It's about a guy named Britt Reid (Seth Rogen), a slacker who lives off the money of his wealthy newspaper magnate father, James, who publishes the Daily Sentinel, in Los Angeles. When James dies, Britt inherits everything, including the Sentinel. He has no interest in the newspaper business, though, so he leaves it in the hands of managing editor Mike Axford (Edward James Olmos). Meanwhile, he fires almost all of his father's staff at the mansion, but is upset when his morning coffee isn't as good as it usually is. So he finds out that his coffee was normally made by James's genius mechanic, Kato, and rehires him. The two quickly become buddies, and one night they go out to decapitate a statue of James. (Neither of them liked him.) After that, Britt witnesses a mugging/possible rape, and decides to intervene. But he's no match for the gang of criminals, who begin to chase him. Then Kato stops them all, as he turns out to be a badass martial artist.

Subsequently, Britt decides they should become vigilantes, but pose as criminals themselves, so that the real criminals of the city wouldn't think to stop them by threatening innocent people. They start wearing masks and suits, and Britt calls himself the Green Hornet. I want to say that while the whole point was to help people, we never see anything like that after the first night. They just go about busting small time criminal operations, eventually building their way up to the top crime boss in L.A., Benjamin Chudnofsky. Britt and Kato really have no idea what they're doing, so Britt asks his new secretary, Lenore Case (Cameron Diaz), who has a degree in criminology, what she thinks the Green Hornet would do. And then he and Kato go ahead and do that. He also forces Axford to publish stories about the Green Hornet, against his better judgement. Also there's a district attorney named Frank Scanlon (David Harbour) who is running for reelection, running on a platform of stopping crime. And he wants the Sentinel to refrain from publishing any stories that would make it look like he's been failing in that area. Which Britt doesn't want to do.

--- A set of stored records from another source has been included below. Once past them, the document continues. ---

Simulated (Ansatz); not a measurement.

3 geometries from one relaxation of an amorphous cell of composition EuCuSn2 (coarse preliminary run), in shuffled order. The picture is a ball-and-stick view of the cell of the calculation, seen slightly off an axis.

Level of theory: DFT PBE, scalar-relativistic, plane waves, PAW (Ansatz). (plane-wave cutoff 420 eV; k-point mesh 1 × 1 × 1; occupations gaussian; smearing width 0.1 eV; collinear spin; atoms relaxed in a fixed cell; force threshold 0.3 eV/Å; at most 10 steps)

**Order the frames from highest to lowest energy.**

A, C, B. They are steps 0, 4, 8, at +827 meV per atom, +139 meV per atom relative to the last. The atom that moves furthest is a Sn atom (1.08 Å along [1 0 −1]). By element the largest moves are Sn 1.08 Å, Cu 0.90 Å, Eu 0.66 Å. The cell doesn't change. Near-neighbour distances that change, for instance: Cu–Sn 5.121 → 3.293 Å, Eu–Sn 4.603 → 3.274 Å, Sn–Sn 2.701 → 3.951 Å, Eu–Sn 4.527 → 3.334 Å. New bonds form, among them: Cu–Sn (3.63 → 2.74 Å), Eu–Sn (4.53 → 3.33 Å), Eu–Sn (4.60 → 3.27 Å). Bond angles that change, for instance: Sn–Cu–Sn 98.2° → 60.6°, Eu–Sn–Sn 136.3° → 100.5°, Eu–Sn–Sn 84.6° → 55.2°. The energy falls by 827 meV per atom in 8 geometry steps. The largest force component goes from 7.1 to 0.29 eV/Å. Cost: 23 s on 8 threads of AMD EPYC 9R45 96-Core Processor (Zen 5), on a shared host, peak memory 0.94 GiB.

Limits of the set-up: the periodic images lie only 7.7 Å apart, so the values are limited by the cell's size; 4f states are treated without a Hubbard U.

Well, it gets more complicated than that, but I don't want to go into any more details. I'll just say that Kato is much more competent and serious than Britt. He thinks of himself and Britt as partners, but Britt thinks of Kato more as a sidekick, which (along with both of them having a romantic interest in Lenore) leads to a temporary end to their partnership. But of course they get back together when Chudnofsky makes his move against the Hornet... and coincidentally, against Britt, for a reason I don't want to get into. I'll also say that I thought a lot of the action, often involving cars Kato had specially built for their crimefighting, was generally better than the humor, even if it felt secondary to it, IMO. And I don't know what else to tell you.